Re: #4 = CLASS!
posted at 8/14/2012 6:10 PM EDT
In Response to Re: #4 = CLASS!
Fletch, the owners have less power individually and when it comes to their legal responsibility toward their employees. CBAs tend to do a good job of limiting the power of the employer to play games with the employee, and in the NHL, this means that arbitration and anti-collusion language make it difficult for the owners to act unilaterally at player negotiations. No single owner has the power to restrain the system, but one or two idiots can set precedents, and there are semi-binding mechanisms in place that make those precedents the new normal - all it takes is one or two arbitration rulings based on an out of whack signing by an idiot and suddently that's the market threshold for players of that calibre. You're arguing against the sliminess of agents by comparing them to the paparazzi? I win. The Cap doesn't invalidate the Expos or Indians or Royals comparison; it's just slightly different because it replaces "budget" with "cap" - either way, Edmonton will have some hard decisions when Eberle, RNH, Hall, Yakupov and whoever else are looking for big money contracts. RFA means that if they paint themselves in a corner after paying one or two of those guys, they might be vulnerable to offer sheets on the others - and offer sheets are inherently inflationary. In fact, if you wanted to do a slime comparison with owners, a great example would be the owner who makes a bunch of RFA offer sheets knowing that they'll all be matched, but forcing the teams to take on more salary than they can handle. Instead we see restraint from ... all but a few idiots.
Posted by Bookboy007
Book, again, you seem to think I'm sticking up for agents, which I'm not. What I'm arguing against is your whistling past the graveyard of owners writing outrageous checks, and then saying it's the agents fault. I'm not even sure that who is at fault matters very much.

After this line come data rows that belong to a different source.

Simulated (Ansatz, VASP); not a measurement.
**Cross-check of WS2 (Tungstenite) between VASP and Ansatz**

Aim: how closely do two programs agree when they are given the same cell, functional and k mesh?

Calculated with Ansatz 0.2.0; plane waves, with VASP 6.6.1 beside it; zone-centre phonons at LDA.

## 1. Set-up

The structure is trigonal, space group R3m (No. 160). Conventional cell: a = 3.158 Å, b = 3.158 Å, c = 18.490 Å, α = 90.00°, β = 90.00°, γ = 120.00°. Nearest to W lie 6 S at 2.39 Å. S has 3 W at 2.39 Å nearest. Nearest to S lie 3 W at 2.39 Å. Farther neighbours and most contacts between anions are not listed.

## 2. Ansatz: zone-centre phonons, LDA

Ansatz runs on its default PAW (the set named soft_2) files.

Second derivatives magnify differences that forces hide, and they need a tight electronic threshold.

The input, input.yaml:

Agents, used-car salesman, divorce lawyers, paparazzi, and snake oil salesmen aren't going to wake up tomorrow and have a moral reconciliation. Nor should they really. Expect them to do what they do.
What's more important than who is at fault, is how to fix the problem. Changes to the CBA, new contract regulations, or giving agents morality training (TT?) all seem woefully unrealistic to solve a problem that could be solved by the owners themselves. Like steve said, they need to plan for the future too and consider the uncertainty of the cap. That's not so hard, and those who do it well will be rewarded. They need to find more effective ways of building quality rosters than throwing top dollar at the FA market. Some teams do this already, others don't. I feel like you are suggesting that everybody change the system to protect the owners who have failed at the current system. Failed, on the basis of their own free-will and bad decisions.
Minnesota has taken in incredible gamble. One that every other team basically balked at. Why can't they just thrive or crumble on the merits of that gamble? Why do we need to protect owners from those shifty agents? There are rules in place, there is a salary cap, and there are a boatload of greedy lawyers on both sides. Let the smartest, shrewdest owner win.
It would be one thing if the owners that were wildly throwing money around won the Cup every year, but that hasn't been the case at all. Of course spending to the cap helps, but I am convinced that there is already enough incentive not to throw gobs of money at FAs. Sure teams still do it, but until the teams signing the Dipietro, Bryzgalov, Leino, and Suter contracts start winning Cups, I don't see a need for changes to protect owners. Let them overspend and fail, others will win.
Until then I'll optimistically enjoy watching the Bruins, Red Wings, and others capitalize on the foolishness of others.
P.S. Expect Seguin's agent to be 'slimy'.